Almodovar: What Makes Pedro Run? Part Two

Almodovar was one of the most refreshing voices of the 1980s, a child prodigy of the New Spain. His generation was determined to throwing out the country’s past, culture, values, even cinema. Indeed, Almodovar’s thematic and visual flamboyance and moral relativism are by-products of Spanish culture under the repressive regime of General Franco. He has shown particular emotional and intellectual affinity with the confusions, anxieties, and desires of young people who came of age in Spain after Franco’s death in 1975.

Almodovar also benefited from the cinematic scenes of Spain and Europe. It’s not a coincidence that he achieved international fame and a cult status when Spanish cinema was at low ebb. In the early 1980s, Spanish films amounted to less than one fifth of an ever-shrinking domestic market. His appearance signaled a new wave in a national cinema, which was beginning to undergo significant changes after Franco’s death.

Almodovar was the most original and pulpy filmmaker of world cinema of the 1980s. In addition to pumping new blood into Spanish film. Almodovar has also created a new style that has been imitated around the world.

Almodovar’s mode is satiric, generous to a fault, and free of judgment and moralizing. Openly gay, he has created characters whose sexuality is fluid, be they heterosexuals, homosexuals, transsexuals, or bisexuals. As a director, he has devoted his work to the exploration of sexual confusions and the redemption power of romantic love, a notion he taken from Hitchcock, who he credits as a major influence on his work and his career.
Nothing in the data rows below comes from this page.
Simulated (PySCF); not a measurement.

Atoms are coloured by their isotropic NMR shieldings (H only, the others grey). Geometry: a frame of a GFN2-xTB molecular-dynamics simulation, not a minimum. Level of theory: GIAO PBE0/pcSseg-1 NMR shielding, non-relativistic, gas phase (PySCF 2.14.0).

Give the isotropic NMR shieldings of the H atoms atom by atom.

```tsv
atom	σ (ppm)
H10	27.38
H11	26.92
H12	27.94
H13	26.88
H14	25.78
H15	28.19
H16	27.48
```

Unlike the other filmmakers in this book, such as Gus Van Sant and Todd Haynes, who were born to middle-class parents, Almodovar, like Terence Davies, is a product of the working class—and a rural one at that. Lacking formal education, he is an autodidact, just like John Waters, but unlike the other directors, who are graduates of film or art schools.

His early films–caustic, irreverent, shocking comedies–made him a favorite in the international art-house cinema. His authorial voice represented idiosyncratic themes, while revealing the sexual chaos that lies beneath “normal life.”

With the exception of “Talk to Her,” a 2003 feature of his later career, in which the two protagonists are men (and straight men at that), and “Bad Education,” there are not many father figures in his films–sometimes there are no men at all. And if there are men, they are placed in the periphery. Moreover, the few prevailing males are one-dimensional, treated as disposable objects, to be killed or to be rid of by women, often violently.

In contrast, the female characters are finely nuanced and complex in terms of motivation, psychology, and conduct. Almodovar celebrates women, because, as he has said time and again, “they are the one who “run the whole gamut.” What’s consistently striking about his oeuvre is the indefatigable and incorrigible optimism of Almodovar’s heroines, despite the odds inherent in their existence.

Almodovar believes that women are closer to their emotions than men, that they are more concerned and more willing to be embarrassed and undignified in their pursuit of love and sex, which for him are the highest goals. But however strong, women need men (if only for sex), which makes them more vulnerable and dependent on men.

Refusing to take moral stance against any issue, Almodovar is a courageously non-judgmental director. His mise en scene is stylized and sometimes theatrical, but it is firmly grounded in strong visual energy and the ability to change tone from scene to scene, and often within the same scene.